Double primroses: pretty, difficult

This article is more than 8 years old

Double primroses may have a nasty habit of dying the minute you turn your back, but Andy Byfield is still bewitched by their beauty

If asked to name something intimately associated with Devon, I hope that the good audience and fine contestants of ITV’s Family Fortunes would shout out that most glorious of spring flowers, the primrose. This year, on road verges and wayside banks up and down God’s Own County, the primroses have grown seemingly more thick and floriferous than ever before, perhaps held back by the cold weather, so that they flowered in one glorious show.

Double primrose ‘Dawn Ansell’. Micropropagation has helped to maintain this variety in cultivation - and it has been used widely for creating new doubles. Photograph: Alamy

As a wild plant, there is nothing that the primrose likes more than to be treated roughly. Thrash, scratch and scrape them and the verge vegetation on which they grow, and they respond magnificently, seeding around with abandon. This is precisely the treatment they get at the hands of the Highways Agency and their contractors Kier Mouchel on the trunk roads through Devon, and they positively flourish on it. If only the same could be said of their double-flowered brethren in gardens.

Primula vulgaris ‘Miss Indigo’, bred by Barnhaven nursery. Photograph: Alamy

Double primroses have been treasured by horticulturists since Elizabethan times, when the different varieties were simply known by the colour: among them, French grey, cream, white and, of course, sulphur. Such plants arose as chance foundlings, but only very rarely, for the doubling of the petals typically occurs at the expense of both the female and male fertile bits of the flower: in short, they are generally incapable of producing seed, even if a bee could manage to pollinate them through their thick tuffet of pleated petals.

By the late nineteenth century, the first varieties received names – ‘Madame Pompadour’ and ‘Arthur du Moulin’ were continental introductions and perhaps the most famous of all – but their rarity in gardens is also in good part because they are have a reputation for being difficult to grow, with an irritating habit of dying when your back is turned on them for a moment. Both are apparently now extinct, in spite of being grown by nurserymen way into the second half of the twentieth century.

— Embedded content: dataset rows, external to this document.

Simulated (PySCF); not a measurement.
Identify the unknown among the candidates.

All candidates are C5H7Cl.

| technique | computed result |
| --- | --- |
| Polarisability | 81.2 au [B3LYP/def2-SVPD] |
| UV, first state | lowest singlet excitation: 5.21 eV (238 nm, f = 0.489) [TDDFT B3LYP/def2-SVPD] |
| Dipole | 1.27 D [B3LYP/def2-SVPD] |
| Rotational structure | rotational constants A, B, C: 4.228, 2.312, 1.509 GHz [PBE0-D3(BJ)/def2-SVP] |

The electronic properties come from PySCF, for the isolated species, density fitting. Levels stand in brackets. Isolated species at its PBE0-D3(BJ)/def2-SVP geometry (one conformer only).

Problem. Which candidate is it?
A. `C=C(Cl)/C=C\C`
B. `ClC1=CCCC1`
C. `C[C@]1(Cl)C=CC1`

Double primrose ‘Chocolate Soldier’, an early Barnhaven nursery raising but now becoming seemingly unobtainable in trade, and heading for the door marked extinction. Photograph: Alamy

So it was especially pleasing to see double primroses growing like veritable multicoloured cauliflowers at Glebe Garden in North Cornwall, home both to keen horticulturist Caroline Stone and her fabulous National Collection. Over the past few years, Caroline has managed to track down roughly 80 varieties, and most more than flourish for her.

The trick for good cultivation, apparently, is to grow them in rich, fertile and well-dug soil (if anything on the heavy side), and feed well, mulching annually with a generous helping of well-rotted manure and leaf mould. Divide every other year, either in early autumn or in May after flowering. They don’t like excessive summer drought, so a spot on the north side of a wall, or shaded by shrubs or summer-growing herbaceous plants seems a requisite too. And in this day of loamless, peat-based composts, vine weevil can be a particular scourge of all primroses, responsible for the loss of many a rarity, so take precautions against them.

Too much effort? I wonder if it is any more onerous than the care needed for the hanging baskets being planted up right now, with hours of rigorous watering, feeding, weeding and dead-heading regimes on the cards over the summer ahead.

At Flete, the walled garden I am restoring, we are slowly building up a collection of doubles, though we have a long way to go before our south Devon collection is as fine as Caroline’s, and much of the fun has been tracking down rare varieties that have largely vanished from cultivation. As for recommended varieties, I would just grab any that you can lay your hands on, as they disappear from commerce quickly.

‘Belarina Pink Ice’ is one of David Kerley’s raisings in recent years, with heavily doubled flowers, and grown in part for the continental pot plant market. Photograph: Alamy

In any case, I don’t think that there is such a thing as an ugly double primrose. But this year, intensely rich yellow ‘Melenoc’h’ available from Barnhaven Primroses in France, the smart rich blue-purple ‘Belarina Amethyst Ice’ bred by David Kerley and widely available in garden centres, and the chargrilled peach with raspberry coulis confection that is ‘Millwood Double’ from the specialist Devon nursery Millwood Plants are among the new varieties that have given me much pleasure.

Such breeders, gardeners and nurserymen are some of the very few taking the extra care needed to grow and produce this age-old group of spring flowers: to them we owe a debt of gratitude.